The events unfold calmly and forthrightly in the film, as Dr. King and his divided civil rights movement start another journey, to assure voting rights for the African American citizens of Alabama in the town of Selma, denied to them by a segregationist government and supporting citizens (including the police). It is an emotional and human film, highlighting the titanic struggle of Dr. King, the African American citizens of Alabama (who braved beatings and murder), and a United States government and judiciary bent not on necessarily doing the right thing, but the most politically expedient thing. As we come back to our current debate regarding Ferguson, Cleveland, New York and other areas of this country, we ask again “are we truly equal, and aren’t all persons created that way?”
In 1965, the city of Selma, Alabama, is still denying voting rights to black citizens, as represented by a elaborate test given to Annie Lee Cooper (Oprah Winfrey) that she can’t possible pass. Local civil rights activists begin counter protests to the denials, and controversially call in Dr. Martin Luther King Jr. (David Oyelowo), two years after his “I Have a Dream” speech.

Truth Keeps Marching: David Oyelowo as Dr. Martin Luther King Jr. (center) in ‘Selma’
Photo credit: Paramount Pictures
Dr, King is getting push back from student leaders and others, bent on more direct confrontation than his non-violent resistance. King’s presence in Selma is immediately seen a threat to both Governor George C. Wallace (Tim Roth) and the political maneuverings of President Lyndon B. Johnson (Tom Wilkinson). When King and the Alabama voting rights supporters attempt three different crossings of the Edward Pettis bridge in Selma, to march to the State Capitol, three historic confrontations of the civil rights movement occur.
The film – directed with passion by Ava DuVernay and written by Paul Webb – is first and foremost a human story. It focuses on the civil rights struggle from the highest leaders to the street soldier marchers. It creates an appropriate and balanced political representation at the governmental levels, and the stakes (and fear) that each person on those levels had to endure. It has a defining performance by David Oyelowo as Dr. King, nuanced and inspiring. All these elements come together to create an understanding for a powder keg situation, and the fuse still burns.
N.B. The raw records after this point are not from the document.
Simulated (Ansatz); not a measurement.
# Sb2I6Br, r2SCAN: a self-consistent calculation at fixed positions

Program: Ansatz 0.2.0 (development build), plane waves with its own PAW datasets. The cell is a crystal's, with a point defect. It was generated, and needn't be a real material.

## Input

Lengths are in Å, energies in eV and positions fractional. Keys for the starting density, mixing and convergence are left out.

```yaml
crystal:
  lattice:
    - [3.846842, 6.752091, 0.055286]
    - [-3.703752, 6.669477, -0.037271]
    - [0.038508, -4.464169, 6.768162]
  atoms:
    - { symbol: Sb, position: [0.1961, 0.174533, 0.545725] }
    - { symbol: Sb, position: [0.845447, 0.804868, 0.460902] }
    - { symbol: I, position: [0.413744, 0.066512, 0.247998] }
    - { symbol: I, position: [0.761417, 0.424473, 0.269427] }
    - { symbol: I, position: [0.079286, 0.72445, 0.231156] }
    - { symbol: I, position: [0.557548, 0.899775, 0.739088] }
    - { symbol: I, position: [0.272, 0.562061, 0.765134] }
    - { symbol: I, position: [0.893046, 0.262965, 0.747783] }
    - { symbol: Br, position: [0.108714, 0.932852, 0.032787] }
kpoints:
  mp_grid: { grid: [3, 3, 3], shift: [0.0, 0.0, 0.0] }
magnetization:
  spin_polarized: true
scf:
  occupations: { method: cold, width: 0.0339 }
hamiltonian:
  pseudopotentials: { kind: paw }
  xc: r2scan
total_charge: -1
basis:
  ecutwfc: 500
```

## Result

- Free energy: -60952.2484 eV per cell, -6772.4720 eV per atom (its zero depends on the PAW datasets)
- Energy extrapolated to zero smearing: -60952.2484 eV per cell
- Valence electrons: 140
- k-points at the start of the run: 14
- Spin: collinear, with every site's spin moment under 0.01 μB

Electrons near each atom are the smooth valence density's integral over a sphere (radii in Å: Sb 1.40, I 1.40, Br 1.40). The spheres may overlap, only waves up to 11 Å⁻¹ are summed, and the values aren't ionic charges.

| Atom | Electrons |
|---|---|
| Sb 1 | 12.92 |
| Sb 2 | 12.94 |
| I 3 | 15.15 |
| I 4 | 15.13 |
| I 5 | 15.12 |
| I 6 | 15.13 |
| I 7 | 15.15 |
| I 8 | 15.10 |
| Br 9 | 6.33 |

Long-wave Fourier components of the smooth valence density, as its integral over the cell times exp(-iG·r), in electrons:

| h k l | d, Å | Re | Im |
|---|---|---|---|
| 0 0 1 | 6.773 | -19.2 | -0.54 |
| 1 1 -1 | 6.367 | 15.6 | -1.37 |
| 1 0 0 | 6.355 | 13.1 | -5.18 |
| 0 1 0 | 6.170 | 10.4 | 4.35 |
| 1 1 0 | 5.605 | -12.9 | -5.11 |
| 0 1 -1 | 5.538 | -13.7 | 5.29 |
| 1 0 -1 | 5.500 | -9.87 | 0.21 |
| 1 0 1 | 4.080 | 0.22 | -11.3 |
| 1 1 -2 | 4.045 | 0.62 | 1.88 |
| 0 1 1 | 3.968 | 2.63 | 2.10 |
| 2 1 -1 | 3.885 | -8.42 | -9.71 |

The representation of the era is precise, and the supporting cast each create bits for their performances that keep the humanity at the forefront. Carmen Ejogo as Dr. King’s wife Coretta has to disseminate the lies and propaganda of a vicious FBI smear campaign against her husband. Tom Wilkinson as Lyndon Johnson steps away from caricature and performs the strange dance of what is right and what is politically advantageous. Oprah Winfrey, one of the most powerful show business influencers and wealthiest persons in the world, represents herself substantially as just another black person trying to vote in the 1960s segregated South, and her familiarity strikes an important chord.
There is a debate in the film, and it is part of the richness of what is at stake. This was a time when King’s efforts of non-violent resistance was getting a push back by other leaders like Malcolm X (Nigel Thatch) and younger student activists. This splintering actually anticipates the riots of Watts and Detroit within the next two years, and ultimately the assassination of Dr. King in 1968. The trials of Selma feels like the last gasp of monumental progress that the civil rights movement accomplished, before the establishment infiltrated and dissolved the power and sympathy that the movement generated.

Dr. King Meets President Johnson (Tom Wilkinson) in ‘Selma’
Photo credit: Paramount Pictures
How does the timing of the film affect our current debate? I counter that it can have a healing emotion. That with the power of the people we can hear a message, and not be afraid to make change because of this message. So much of the governmental reaction is fear and loathing. Fear that their cushy government jobs (president, governor, police chief) will go away, and loathing in their consciousness when contributing to societal hate. Whatever lessons come from “Selma,” they can be applied to now, if experienced authentically.
Dr. King quoted an older African American woman in his speech that he finally gave on the Alabama State Capitol steps after the march. She was part of the bus boycotts of the 1950s, the spark that launched the modern civil rights movement. She said her feet were tired but her soul was rested. If you feel tired about the current debate, “Selma” can rest your soul.